Paradox: Board Stewardship for Trust in Corporate Governance

Dr. Srinath Sridharan, Policy Researcher & Corporate Advisor

Indian corporates stand at a crossroads. The choice is clear: embrace a new model of Board stewardship that prioritises stakeholder trust, or risk falling behind in an increasingly transparent and accountable global market. The path forward requires vision, commitment, and a steadfast dedication to principles that transcend profit. In an era where corporate missteps make headlines, the role of board stewardship in maintaining stakeholder trust has never been more critical.

It is often assumed that adhering to corporate governance standards naturally leads to board stewardship, eventually fostering stakeholder trust. However, this assumption is both ironic and paradoxical. True board stewardship is not merely an outcome of good corporate governance; rather, it is a prerequisite for building and maintaining stakeholder trust in governance itself. Without this foundational stewardship, even the most robust governance frameworks may fail to earn the trust and confidence of stakeholders.
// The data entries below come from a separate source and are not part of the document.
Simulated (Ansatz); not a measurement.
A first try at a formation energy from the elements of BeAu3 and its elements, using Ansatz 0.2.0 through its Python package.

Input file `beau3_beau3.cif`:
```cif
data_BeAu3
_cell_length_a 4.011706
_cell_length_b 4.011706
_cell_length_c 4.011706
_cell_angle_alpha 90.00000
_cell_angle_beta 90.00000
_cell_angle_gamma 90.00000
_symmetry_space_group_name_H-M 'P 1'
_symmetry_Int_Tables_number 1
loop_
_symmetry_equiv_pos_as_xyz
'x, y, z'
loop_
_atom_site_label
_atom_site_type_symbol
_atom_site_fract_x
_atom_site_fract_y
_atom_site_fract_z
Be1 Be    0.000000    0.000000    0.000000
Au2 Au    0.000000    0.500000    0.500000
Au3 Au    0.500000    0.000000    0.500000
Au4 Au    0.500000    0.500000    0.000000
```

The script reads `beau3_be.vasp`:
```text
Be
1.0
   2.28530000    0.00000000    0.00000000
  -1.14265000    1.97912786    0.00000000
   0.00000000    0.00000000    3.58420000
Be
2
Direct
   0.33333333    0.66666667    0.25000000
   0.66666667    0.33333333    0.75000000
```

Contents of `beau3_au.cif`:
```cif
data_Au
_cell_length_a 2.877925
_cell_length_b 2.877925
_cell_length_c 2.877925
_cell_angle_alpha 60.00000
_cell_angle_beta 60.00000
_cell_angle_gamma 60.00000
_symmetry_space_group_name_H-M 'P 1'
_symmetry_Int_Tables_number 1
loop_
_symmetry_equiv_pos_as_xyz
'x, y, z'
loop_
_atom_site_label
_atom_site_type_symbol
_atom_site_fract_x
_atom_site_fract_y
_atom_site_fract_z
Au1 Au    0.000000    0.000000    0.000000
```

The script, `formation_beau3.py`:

Board members are the custodians of an enterprise’s long-term vision. Their decisions shape not only the future of their companies but also the economic and social fabric of the nation. Firstly, the fiduciary duty of Boards extends beyond shareholders to encompass all stakeholders. This inclusive approach to governance recognises that the sustainability and profitability of a company are intertwined with its social and environmental impact. Boards must therefore integrate ESG considerations into their strategic frameworks, ensuring that corporate actions align with broader societal goals.

Transparency is another indicator of effective stewardship. Boards must champion rigorous disclosure practices, providing stakeholders with clear, accurate, and timely information. This transparency fosters trust and regulatory comfort and enables informed decision-making among investors, employees, and other stakeholders.

Accountability mechanisms are equally essential. Boards must establish robust systems for monitoring and evaluating executive performance, ensuring that leadership actions reflect the company’s stated values and objectives. This includes setting clear expectations, conducting regular performance reviews, and implementing consequences for misconduct.

Stakeholder engagement is a critical component of modern stewardship. Boards must actively seek input from diverse stakeholder groups, understanding their perspectives and addressing their concerns. This engagement fosters a sense of inclusion and ensures that corporate strategies are responsive to the needs of the community. Furthermore, it can uncover potential risks and opportunities that might otherwise be overlooked.

The composition of the Board itself is a reflection of its commitment to effective stewardship. Diversity in board membership—encompassing gender, ethnicity, experience, and expertise—enhances decision-making by bringing varied perspectives to the table.

In addition to internal practices, Boards must also advocate for systemic changes that promote better governance across the corporate sector. This includes supporting regulatory reforms that enhance transparency and accountability, as well as participating in industry initiatives that set higher standards for ethical conduct. The role of Independent directors is particularly crucial in this context. Their unbiased oversight can prevent conflicts of interest and ensure that Board decisions prioritise the company’s long-term interests over short-term gains.

Ultimately, the essence of board stewardship lies in its ability to balance diverse stakeholder interests while steering the company towards sustainable growth. In doing so, Boards can rebuild and sustain the trust that is foundational to successful corporate governance.